LibGuides: Data Services: Documentation

DMPs and Data Documentation

Documenting the data collection process is an important part of good research data management practices. It allows for sharing and reuse of data by others, enables the replication of the research and serves as a reference for the research team to verify findings and compare the research project with others. Depending on the data collected and the research project, different types of documentation can be useful.

Because documenting data has many benefits, DMPs include questions about the practice such as:

What documentation and metadata will accompany the data?

What information is needed for the data to be to be read and interpreted in the future?
What metadata standards will you use and why?

How will you make sure that documentation is created or captured consistently throughout your project?

How will you capture / create this documentation and
metadata?

Guidance:

Describe the types of documentation that will accompany
the data to help secondary users to understand and reuse it.
This should at least include basic details that will help people
to find the data, including who created or contributed to the data,
its title, date of creation and under what conditions it can be accessed.

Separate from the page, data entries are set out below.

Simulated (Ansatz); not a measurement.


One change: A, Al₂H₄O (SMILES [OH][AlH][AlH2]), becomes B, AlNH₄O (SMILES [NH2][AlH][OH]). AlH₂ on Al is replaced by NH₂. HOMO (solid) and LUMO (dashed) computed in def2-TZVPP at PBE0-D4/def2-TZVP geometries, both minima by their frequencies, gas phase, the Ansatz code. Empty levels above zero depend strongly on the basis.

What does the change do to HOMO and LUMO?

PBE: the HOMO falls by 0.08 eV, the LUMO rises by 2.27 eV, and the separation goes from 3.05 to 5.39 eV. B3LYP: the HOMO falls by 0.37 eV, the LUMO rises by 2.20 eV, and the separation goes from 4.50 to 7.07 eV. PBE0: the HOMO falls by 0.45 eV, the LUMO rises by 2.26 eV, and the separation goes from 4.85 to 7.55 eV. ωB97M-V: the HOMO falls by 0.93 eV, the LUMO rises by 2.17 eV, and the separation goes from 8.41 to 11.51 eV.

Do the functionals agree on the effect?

Documentation may also include details on the methodology used,
analytical and procedural information, definitions of variables,
vocabularies, units of measurement, any assumptions made,
and the format and file type of the data.

Consider how you will capture this information and where it will
be recorded. Wherever possible you should identify and use existing community standards.

Consider including information that aids in reproducibility with information about file types,software accessibility and by
referencing all relevant software / versions used when
analyzing data. https://f1000research.com/articles/9-1257/v2

Note: This section is really about project management,
In larger projects, different team members may not interact regularly, and may be working on discrete portions
of the project, so it is important to establish clear
and explicit procedures. This also is useful
in the event of turnover among the project team.

A Brief Introduction to Data Documentation

Data documentation explains how data were created or digitized, what data mean, what their content and structure are and any data manipulations that may have taken place. Documenting data should be considered best practice when creating, organising and managing data and is important for data preservation. Whenever data are used sufficient contextual information is required to make sense of that data.

Good data documentation includes information on:

The context of data collection: project history, aim, objectives and hypotheses.
Data collection methods: sampling, data collection process, instruments used, hardware and software used, scale and resolution, temporal and geographic coverage and secondary data sources used.
Dataset structure of data files, study cases, relationships between files.
Data validation, checking, proofing, cleaning and quality assurance procedures carried out.
Changes made to data over time since their original creation and identification of different versions of data files.
Information on access and use conditions or data confidentiality.

At the data-level, documentation may include:

Names, labels and descriptions for variables, records and their values.
Explanation or definition of codes and classification schemes used.
Definitions of specialist terminology or acronyms used.
Codes of, and reasons for, missing values
Derived data created after collection, with code, algorithm or command file
Weighting and grossing variables created
Data listing of annotations for cases, individuals or items

Data-level descriptions can be embedded within a data file itself. Many data analysis software packages have facilities for data annotation and description, as variable attributes (labels, codes, data type, missing values), data type definitions, table relationships, etc.

Other documentation may be contained in publications, final reports, working papers and lab books or created as a data collection user guide.

Taken From:

Veerle Van den Eynden, Louise Corti, Matthew Woollard, Libby Bishop and Laurence Horton. 2011. Managing and Sharing Data: Best Practices for Researchers. 3rd Edition. U.K Data Archive. Accessed March 6th, 2021. https://ukdataservice.ac.uk/media/622417/managingsharing.pdf

How to Document Data

Approaches to Documentation can include:

Readme Files: Provides information about a data file to ensure that it correctly interpreted. Cornell University has an excellent guide on Readme files.
Codebooks: Describes the contents and structure of data collection. It provides information about the study, variables, data files, etc. The DDI Alliance has a comprehensive guide on how to create a codebook.
Data Dictionaries: Makes data understandable by explaining the meaning of the variables and values. The Open Science Framework has a guide on how to create a data dictionary.